Question

The value of ${\cos ^2}\left( {\dfrac{\pi }{{12}}} \right) + {\cos ^2}\left( {\dfrac{\pi }{4}} \right) + {\cos ^2}\left( {\dfrac{{5\pi }}{{12}}} \right)$ is
1 $\dfrac{3}{2}$
2 $\dfrac{2}{3}$
3 $\dfrac{{\left( {3 + \sqrt 3 } \right)}}{2}$
4 $\dfrac{2}{{\left( {3 + \sqrt 3 } \right)}}$

Answer 1

We know that an equation involving one or more trigonometric ratios of unknown angles is called a trigonometric equation. To evaluate the given trigonometric function, the equation consists of cos functions, as we know that the value of ${\cos ^2}\left( {\dfrac{\pi }{{12}}} \right)$, cannot be directly substituted hence, we need to simplify the value of ${\cos ^2}\left( {\dfrac{\pi }{{12}}} \right)$, then substitute it in the given trigonometric function to get the value.
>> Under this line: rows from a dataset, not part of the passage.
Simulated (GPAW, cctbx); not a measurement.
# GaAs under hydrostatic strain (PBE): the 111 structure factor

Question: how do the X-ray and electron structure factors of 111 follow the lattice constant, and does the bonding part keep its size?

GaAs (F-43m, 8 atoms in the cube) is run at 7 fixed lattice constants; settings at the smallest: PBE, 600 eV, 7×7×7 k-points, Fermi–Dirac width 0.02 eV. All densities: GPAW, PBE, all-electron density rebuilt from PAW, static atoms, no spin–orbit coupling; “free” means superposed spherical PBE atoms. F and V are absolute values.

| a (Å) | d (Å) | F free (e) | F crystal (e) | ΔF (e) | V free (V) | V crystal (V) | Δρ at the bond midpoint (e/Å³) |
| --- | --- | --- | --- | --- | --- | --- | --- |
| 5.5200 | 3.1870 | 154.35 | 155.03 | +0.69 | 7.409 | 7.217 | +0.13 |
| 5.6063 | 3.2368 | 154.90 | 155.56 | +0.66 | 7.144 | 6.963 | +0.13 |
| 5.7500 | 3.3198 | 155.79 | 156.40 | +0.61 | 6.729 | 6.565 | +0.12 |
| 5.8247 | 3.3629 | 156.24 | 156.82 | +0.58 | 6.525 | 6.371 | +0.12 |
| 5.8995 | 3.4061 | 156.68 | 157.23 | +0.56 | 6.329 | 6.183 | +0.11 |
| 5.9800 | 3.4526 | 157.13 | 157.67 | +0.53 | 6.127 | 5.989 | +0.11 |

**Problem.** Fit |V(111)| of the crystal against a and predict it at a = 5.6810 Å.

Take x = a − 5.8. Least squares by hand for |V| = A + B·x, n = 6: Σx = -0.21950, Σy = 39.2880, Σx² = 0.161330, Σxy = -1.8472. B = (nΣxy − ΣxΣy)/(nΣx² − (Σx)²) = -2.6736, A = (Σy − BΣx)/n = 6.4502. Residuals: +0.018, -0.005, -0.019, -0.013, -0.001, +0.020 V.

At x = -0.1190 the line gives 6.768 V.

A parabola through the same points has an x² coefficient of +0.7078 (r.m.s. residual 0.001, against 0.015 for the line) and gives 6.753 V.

Complete step by step answer:
Let us write the given function:
${\cos ^2}\left( {\dfrac{\pi }{{12}}} \right) + {\cos ^2}\left( {\dfrac{\pi }{4}} \right) + {\cos ^2}\left( {\dfrac{{5\pi }}{{12}}} \right)$
In which we need to find the value of this function, hence let us simplify the ${\cos ^2}\left( {\dfrac{\pi }{{12}}} \right)$, in simplified way as:
${\cos ^2}\left( {\dfrac{\pi }{{12}}} \right) = {\left[ {\cos \left( {\dfrac{\pi }{2} - \dfrac{{5\pi }}{{12}}} \right)} \right]^2}$
$\Rightarrow {\cos ^2}\left( {\dfrac{\pi }{{12}}} \right) = {\left( {\sin \dfrac{{5\pi }}{{12}}} \right)^2}$
As we are given with the expression, let us substitute and evaluate the function i.e.,
${\cos ^2}\left( {\dfrac{\pi }{{12}}} \right) + {\cos ^2}\left( {\dfrac{\pi }{4}} \right) + {\cos ^2}\left( {\dfrac{{5\pi }}{{12}}} \right)$
$= {\sin ^2}\left( {\dfrac{{5\pi }}{{12}}} \right) + {\cos ^2}\left( {\dfrac{{5\pi }}{{12}}} \right) + {\cos ^2}\left( {\dfrac{\pi }{4}} \right)$
Simplifying the terms, we get:
$= 1 + {\left( {\dfrac{1}{{\sqrt 2 }}} \right)^2}$
$= 1 + \left( {\dfrac{1}{2}} \right)$
$= \dfrac{3}{2}$

So, the correct answer is “Option 1”.

Note: The key point to evaluate any trigonometric function is that we must know all the basic trigonometric functions and their relation. As in the given equation consists of cos functions, hence we must know all the trigonometric identities with respect to the function.